Season 2, Episode 1
We have just released a new series of five one-hour Freakonomics Radio specials to public-radio stations across the country. (Check here for your local station.) These new shows are what might best be called “mashupdates” — that is, mashups of earlier podcasts that have also been updated with new interviews, etc.
If you are a charter subscriber to our podcast (remember this one on the dangers of safety, or this one on the obesity epidemic?), then some of this material will be familiar to you. If you are one of the people who have heard these new shows on the radio and wondered when they’d hit the podcast stream — well, that time is now. We’ll be releasing all five hours over the next ten weeks.
This first episode is called “The Days of Wine and Mouses.” (Download/subscribe at iTunes, get the RSS feed, listen via the media player above, or read the transcript here.) Here’s what you’ll be hearing:
When you take a sip of Cabernet, what are you tasting? The grape? The tannins? The oak barrel? Or is it the price?
Believe it or not, the most dominant flavor may be the dollars. Thanks to the work of some intrepid and wine-obsessed researchers (yes, there is an American Association of Wine Economists), we have a new understanding of the relationship between wine, critics, and consumers.

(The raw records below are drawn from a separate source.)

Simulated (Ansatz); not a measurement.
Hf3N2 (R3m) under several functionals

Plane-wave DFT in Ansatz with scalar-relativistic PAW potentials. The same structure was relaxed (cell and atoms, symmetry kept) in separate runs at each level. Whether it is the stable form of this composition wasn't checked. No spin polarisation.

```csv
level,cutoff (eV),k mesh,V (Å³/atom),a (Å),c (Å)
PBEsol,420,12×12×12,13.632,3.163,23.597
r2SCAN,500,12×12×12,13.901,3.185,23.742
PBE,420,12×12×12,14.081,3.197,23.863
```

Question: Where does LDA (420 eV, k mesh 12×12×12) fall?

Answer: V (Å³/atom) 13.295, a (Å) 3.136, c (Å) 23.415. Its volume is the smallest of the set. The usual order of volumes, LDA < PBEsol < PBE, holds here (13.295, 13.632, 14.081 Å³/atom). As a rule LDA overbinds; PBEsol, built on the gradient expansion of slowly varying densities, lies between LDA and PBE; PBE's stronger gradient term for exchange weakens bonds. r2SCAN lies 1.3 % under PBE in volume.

One of these researchers is Robin Goldstein, whose paper detailing more than 6,000 blind tastings reaches the conclusion that “individuals who are unaware of the price do not derive more enjoyment from more expensive wine.”
Why, then, do we pay so much attention to critics and connoisseurs who tell us otherwise? That’s the question we set out to answer. You’ll hear from Steve Levitt, who admits his palate is “underdeveloped,” about a wine stunt he pulled on his elders at Harvard’s Society of Fellows; and wine broker Brian DiMarco pulled a stunt of his own on his wine-savvy employees.
Also in this hour, I witness an incident in a restaurant that would doom any dining experience: a customer one table away was served a salad with a dead mouse in it. How does a business respond in the face of such a disaster?
Vincent Herbert, the CEO of the restaurant in question, Le Pain Quotidien, explains what happened and how he coped. Crisis-control expert Andrew Gowers gives us some insight from facing the public on behalf of Lehman Brothers, post-collapse, and BP after the Deepwater Horizon oil spill.